Feedback is welcome. I've got two fairly heavy-duty patches in the queue for Drupal 6 that address the rendering side of things, but the architectural questions are bigger than just rendering -- it's an opportunity for us to carve out a new, more robust system that will help Drupal grow into a more connected, more flexible system.

Thoughts? Talk, follow Drupal hackers!

Comments on this post will automatically be closed three months from the original post date.

Comments

That the node object

That the node object contains pre-rendered HTML has always struck me as one of the most insane and frustrating aspects of Drupal. The first two proposed changes here would certainly be welcome structural changes.

Support for multiple output formats needs more consideration and articulation, however. As someone who spends a lot of time doing theming on multiple platforms (Django, Drupal, and until recently, some custom data-driven systems), my biggest concern with the proposal is the notion that the 'options' array should be in charge of controlling the desired output format. I hope it is not a misreading or semantic quibble to suggest this use of the options array might work better as a form of hinting.

It seems likely that a module developer or even someone simply cooking up their own nodetype with CCK will not be able to anticipate all of the possible and useful output paths for their own data. Hints could suggest things like how to handle content filtering and desired field ordering, but the theme layer should reserve the right to trample any and all of those hints in the service of creating the final output. In the absence of an override, rendering could fall back to the hints, and then to defaults.

Another output path, one that might be valuable in commercial and government settings, would be OpenDocument.

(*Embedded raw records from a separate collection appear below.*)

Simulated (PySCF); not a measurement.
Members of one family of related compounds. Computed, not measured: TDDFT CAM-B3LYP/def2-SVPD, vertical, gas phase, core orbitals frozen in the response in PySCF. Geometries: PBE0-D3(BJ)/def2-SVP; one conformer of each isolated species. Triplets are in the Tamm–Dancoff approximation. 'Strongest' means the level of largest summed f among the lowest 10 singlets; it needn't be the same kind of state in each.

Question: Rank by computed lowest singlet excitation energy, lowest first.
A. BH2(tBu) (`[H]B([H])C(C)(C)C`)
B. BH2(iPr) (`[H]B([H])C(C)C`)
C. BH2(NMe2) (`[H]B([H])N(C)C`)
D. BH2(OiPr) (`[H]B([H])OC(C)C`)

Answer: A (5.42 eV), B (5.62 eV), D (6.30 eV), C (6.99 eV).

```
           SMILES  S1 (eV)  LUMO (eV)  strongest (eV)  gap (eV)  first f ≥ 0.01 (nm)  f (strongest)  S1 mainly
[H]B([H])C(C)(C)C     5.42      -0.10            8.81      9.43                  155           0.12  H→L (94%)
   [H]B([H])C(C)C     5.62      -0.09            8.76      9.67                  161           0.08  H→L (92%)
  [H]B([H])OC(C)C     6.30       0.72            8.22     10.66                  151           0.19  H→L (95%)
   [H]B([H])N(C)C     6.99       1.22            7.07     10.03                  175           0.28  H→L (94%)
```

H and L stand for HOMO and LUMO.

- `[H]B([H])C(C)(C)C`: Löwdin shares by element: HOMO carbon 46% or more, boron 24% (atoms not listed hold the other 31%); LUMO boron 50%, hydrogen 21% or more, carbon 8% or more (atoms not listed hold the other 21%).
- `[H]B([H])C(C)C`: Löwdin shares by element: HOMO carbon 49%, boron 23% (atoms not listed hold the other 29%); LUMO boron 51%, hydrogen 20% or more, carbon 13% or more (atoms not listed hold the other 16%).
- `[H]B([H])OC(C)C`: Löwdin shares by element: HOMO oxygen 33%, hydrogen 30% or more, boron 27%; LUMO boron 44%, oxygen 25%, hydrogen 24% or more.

Finally, and maybe this is a bit crackpot (it is past my bed time)... perhaps the theme system itself could be overhauled to handle multiple output paths by simple convention. A themer could stuff all their HTML-theming related code and templates into theme/html, PDF theming into theme/pdf and so forth, to allow fine-grained control over output of the same data in different formats. Nodes, views, and the like could be accessed with a ?format= querystring appended to the path, and each output format's template.php file could tell Drupal how to handle things like http headers.

Multiple output formats and the dangers of 'options'

You raise an interesting question, and the idea of 'hinting' information is interesting. The idea of the options array was originally to replace the possible explosion of 'Oh, and parameter 43 is the 'should we show comments below links' boolean...' scenarios. Currently, we use these parameters as indications of what sort of context the node is being built in, and/or what pieces of information it should include.

The 'node styles' patch that was in the queue for D6 did some of that -- it allowed each node style (like teaser and full and feed) to specify a set of default options. Should links be included? Should viewing the node in this style automatically flip the 'this node has been viewed' flag? etc. I think the biggest problem with that patch is that it muddies the distinction between contextual differences and structural differences. 'Output for an RSS feed' and 'Output in teaser mode' sound similar but really they're very different. 'Teaser' is a given view of a node, while 'RSS feed' is an explicit output format.

Complicating matters, of course, is the fact that many users want to have a special 'rss feed' version of the node to go with that specific output format. ;-)

The querystring solution sounds relatively elegant -- we tend to favor the clean URL concept but querystrings seem ideal for specifying nonstandard render output and formats...

Re: options

The idea of the options array was originally to replace the possible explosion of 'Oh, and parameter 43 is the 'should we show comments below links' boolean...' scenarios.

That would be pretty dang nice -- it certainly would make theming and debugging a lot nicer. My thought is simply that if the node data is being passed to the theme as proposed, can't many of the things handled in options array simply be handled by the theme at that point? If the theme has the data and the context, I would argue a sensible option would be to allow the theme itself to make decisions such as the one you mention.

The tradeoffs, I suspect, would be pushing too much logic into the theme layer (though if that logic lives in template.php and not in .tpl files, that doesn't seem so bad) and making more work for themers. More work is tricky too. I can imagine on my recent project (big site, exacting client) it would mean less work and cognitive dissonance, but it could (at least without sane defaults) mean more work for smaller scale projects

The 'node styles' patch that was in the queue for D6 did some of that.

As much as I'm working with Drupal these days, I need to follow the community more and be less of a consumer. Is the patch still in the queue or are you trying to get more of these ideas integrated prior to the freeze?

The querystring solution sounds relatively elegant -- we tend to favor the clean URL concept but querystrings seem ideal for specifying nonstandard render output and formats...

The clean url format would be cool as well. The motivation for using query strings is the notion that the clean url is basically the canonical, default view of the data, and a query string could make sense conceptually as an output modifier on the atomic unit of content, rather than appending the url.

But I was just making that part up as I wrote it last night, based on a quite successful pattern I used for a small internal Django project where we split up the template files on the filesystem in a similar way.

That would be pretty dang

That would be pretty dang nice -- it certainly would make theming and debugging a lot nicer. My thought is simply that if the node data is being passed to the theme as proposed, can't many of the things handled in options array simply be handled by the theme at that point? If the theme has the data and the context, I would argue a sensible option would be to allow the theme itself to make decisions such as the one you mention.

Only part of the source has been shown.